The Georgia Institute of Technology, supported by the Kendeda Fund, invited architects across the country to participate in a competition that envisioned a Living Building at Georgia Tech. As one of three finalists, we joined forces with engineers, landscape architects and a cost estimator to realize Georgia Tech’s vision for a new exemplary building that meets the highest standard of beauty, sustainability, and replicability.
The Living Building Challenge (LBC) represents a transformative shift in our approach to how buildings are designed, built, and inhabited. Instead of merely trying to ensure that buildings are safe for occupants, or that we try to reduce the negative environmental consequences of how they are built and operated, LBC asks, “Instead of making buildings ‘less bad’, how can buildings be ‘good’?” How can we make the act of building to be restorative, with net positive impact on the environment and on human health? What would be required for buildings to take nature as their model, living off the sun and rain falling on the site, to incorporate no materials that threaten health, to reject the very notion of ‘waste’?

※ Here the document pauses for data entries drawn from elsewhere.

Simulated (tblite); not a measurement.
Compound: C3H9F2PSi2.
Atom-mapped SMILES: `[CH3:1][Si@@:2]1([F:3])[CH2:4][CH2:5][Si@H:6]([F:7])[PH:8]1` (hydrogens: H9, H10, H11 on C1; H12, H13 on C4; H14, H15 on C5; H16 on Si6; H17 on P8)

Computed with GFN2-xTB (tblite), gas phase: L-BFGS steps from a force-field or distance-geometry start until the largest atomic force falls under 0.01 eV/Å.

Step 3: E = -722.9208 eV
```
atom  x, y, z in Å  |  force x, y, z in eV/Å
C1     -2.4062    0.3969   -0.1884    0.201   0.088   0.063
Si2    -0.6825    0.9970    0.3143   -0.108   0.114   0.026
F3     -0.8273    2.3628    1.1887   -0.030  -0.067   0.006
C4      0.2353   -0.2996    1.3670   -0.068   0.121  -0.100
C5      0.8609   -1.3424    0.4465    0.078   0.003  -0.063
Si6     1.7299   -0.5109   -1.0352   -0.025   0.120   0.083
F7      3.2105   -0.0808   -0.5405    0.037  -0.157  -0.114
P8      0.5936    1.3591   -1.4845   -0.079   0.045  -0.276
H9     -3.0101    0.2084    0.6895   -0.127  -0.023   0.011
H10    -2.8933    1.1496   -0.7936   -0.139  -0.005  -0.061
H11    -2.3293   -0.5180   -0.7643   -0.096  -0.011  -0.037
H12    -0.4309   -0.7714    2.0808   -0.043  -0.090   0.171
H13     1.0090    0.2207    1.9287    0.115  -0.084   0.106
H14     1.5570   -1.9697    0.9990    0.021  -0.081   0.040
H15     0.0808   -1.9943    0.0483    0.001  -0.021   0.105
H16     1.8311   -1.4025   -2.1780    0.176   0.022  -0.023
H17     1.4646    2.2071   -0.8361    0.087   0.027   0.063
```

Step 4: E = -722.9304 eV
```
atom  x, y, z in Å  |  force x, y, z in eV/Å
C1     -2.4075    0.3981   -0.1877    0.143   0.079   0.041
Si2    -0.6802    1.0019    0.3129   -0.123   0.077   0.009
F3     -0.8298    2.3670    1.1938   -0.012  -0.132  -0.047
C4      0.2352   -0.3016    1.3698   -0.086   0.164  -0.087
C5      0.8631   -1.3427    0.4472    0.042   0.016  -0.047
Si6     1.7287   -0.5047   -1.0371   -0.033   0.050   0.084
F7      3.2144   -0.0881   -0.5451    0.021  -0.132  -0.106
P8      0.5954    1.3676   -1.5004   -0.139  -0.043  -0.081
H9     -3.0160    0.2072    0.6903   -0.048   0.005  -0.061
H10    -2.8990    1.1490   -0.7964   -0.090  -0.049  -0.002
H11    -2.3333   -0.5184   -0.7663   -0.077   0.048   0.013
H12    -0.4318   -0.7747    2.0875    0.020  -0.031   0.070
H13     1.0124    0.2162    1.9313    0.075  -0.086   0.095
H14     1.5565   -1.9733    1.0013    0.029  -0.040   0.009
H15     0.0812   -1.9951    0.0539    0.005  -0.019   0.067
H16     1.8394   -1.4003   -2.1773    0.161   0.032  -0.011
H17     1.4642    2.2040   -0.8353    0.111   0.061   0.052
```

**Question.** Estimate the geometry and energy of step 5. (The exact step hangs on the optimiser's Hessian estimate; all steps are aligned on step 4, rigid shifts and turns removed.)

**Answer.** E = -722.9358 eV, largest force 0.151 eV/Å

With goals this high, it’s perhaps not surprising that only a handful of buildings by 2015 had achieved full LBC certification. Not to mention you also have to prove that you’ve met these goals by submitting operational data after 1 year of occupancy. The projects that make it to the finish line have often been small, located in mild climates, with relatively low energy intensity uses, and had the good fortune to be occupied by highly engaged users, committed to adjusting their behavior and even their clothing in alignment with the limitations of the building.
For LBC to become not just an inspirational special case but the new normal, we need to show that it can work in large buildings, in urban settings, in challenging climates, supporting a wide range of energy intensity uses, and be a building that invites occupant engagement but can be occupied by mere mortals, not saints. We need an affordable, replicable template.
In late 2015 early 2016, the Georgia Institute of Technology conducted an ‘Ideas Competition’ that explored how to make Living Building Challenge certified buildings affordable and replicable in the hot, humid South. Given an entire precinct of campus as a potential site, the three final interdisciplinary design teams were challenged to produce specific design proposals testing how a building providing labs, classrooms, and offices could be integrated into a restored landscape on a modest budget. Georgia Tech’s staff, faculty, and students observed the process while the School of Architecture’s design studios paralleled the competition.
For 90 intense days, we collaborated with architects from two other firms (Collins Cooper Carusi and Hellmuth & Bicknese), landscape architects from Andropogon and HGOR, engineers from Newcomb & Boyd, Point Energy Innovations, energy consultants pattern r+d, Sherwood Design Engineers, Long Engineering and Uzun+Case, and perhaps most crucially the cost estimators of the Palacio Collaborative.
Challenged to think differently with such a diverse group, the team used new collaboration tools like online meeting spaces and blogs to collect research ideas. Our team created new tools, such as The Hive and the Materials Petal Database — a crowdsourced collection of materials for the Living Building Challenge — for both developing and evaluating the design. At the end of the competition, the team presented two design concepts to form a dialogue of ideas.
By sharing what we’ve learned, we hope it can be transformative for you.